These young women from the worlds of Ishiguro and Isherwood are losing themselves in the fleeting moments of music, or solitude, which might make one slow down and dance, or mutter the most delicate fantasies. Or sing out the wildest dream. I love the humanity these two writers bring to their prose, and having fallen for Isherwood hope to continue exploring Ishiguro’s works for more of the same. Distractingly, however, I feel my appreciation for Isherwood extends into a complex realm where I have found odd little commonalities between us and have read extensively of his works, crowding out other writers. I now increasingly read the work of his peers as well, namely W.H. Auden, Stephen Spender, Paul Bowles and Gore Vidal. Upon the release of Tom Ford’s adaptation of Isherwood’s seminal A Single Man, I braced myself emotionally for the worst. However, I absolved Mr. Ford upon seeing the film. Further processing had to occur when I was hanging out in the Park Branch public library down from my apartment on Page Street. I read an interview by The Advocate magazine of Ford, who spoke of his affinity for Isherwood and – the catalyst for crazy – spoke to an experience of having met Isherwood in southern California in his youth. Knowing that Isherwood died in 1986, I will never meet my most revered artistic predecessor. Simply, I was jealous of Ford, yet feeling this allowed for his adoption of Isherwood’s text to spark my own mental disengagement from Isherwood’s literary world, in which I had become enmeshed.

Slowly I am moving away from exclusively reading Isherwood & Friends, even if it is only down the library shelf at Ishiguro. Yet what I have read up to this point is promising, and hope that the recently checked out An Artist of the Floating World, and When We Were Orphans contribute to a new pocket of knowledge in the literary solar system in my head.

Works Cited

Isherwood, Christopher. The Berlin Stories. New York: New Directions, 1935. Print

Ishiguro, Kazuo. Never Let Me Go. New York: Alfred A. Knopf, 2005. Print.

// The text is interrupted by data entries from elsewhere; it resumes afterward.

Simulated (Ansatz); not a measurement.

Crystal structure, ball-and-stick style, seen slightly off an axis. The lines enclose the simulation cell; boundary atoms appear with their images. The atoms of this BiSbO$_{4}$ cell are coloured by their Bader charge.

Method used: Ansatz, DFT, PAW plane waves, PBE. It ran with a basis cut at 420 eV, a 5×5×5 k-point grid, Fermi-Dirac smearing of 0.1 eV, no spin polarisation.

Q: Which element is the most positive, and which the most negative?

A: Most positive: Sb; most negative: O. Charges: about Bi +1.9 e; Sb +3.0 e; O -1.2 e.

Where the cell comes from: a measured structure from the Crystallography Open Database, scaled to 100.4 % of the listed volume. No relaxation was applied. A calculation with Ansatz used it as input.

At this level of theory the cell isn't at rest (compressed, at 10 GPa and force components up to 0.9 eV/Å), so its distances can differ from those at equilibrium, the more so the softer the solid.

Ishiguro, Kazuo. Nocturnes: Five Stories of Music and Nightfall. New York: Vintage International, 2009. Print.

Travelogue

[Travelogue] Get on the train

When having to move from here to there with the distance not being practical for your own two feet to carry you, trains are a delightful alternative. More passive than piloting your own automobile through the cosmos of spacey drivers out on the endless roads, riding the train can lend some quiet meditative space. Unlike the droning, stale-aired tube that is modern air travel, one can often move more freely on a railed vessel, not to mention exit entirely. Waiting for the next stop is usually the best option for getting off, but if one simply must exit with haste – let us say due to being chased amidst intrigue, attempting survival in light of burning or exploding carriage, et cetera – the likelihood of landing in one piece is better when jumping from a train than an airplane. You are afforded the experience of sensing the progression in movement of your journey across the landscape when you ride a train as well. Underground lines can be a little noisy, crowded, and potentially stiflingly hot; but subways are often fast and convenient, being located in dense urban centers which suffuse them with practical use and influence over lifestyle and terrain, both in formation and identity.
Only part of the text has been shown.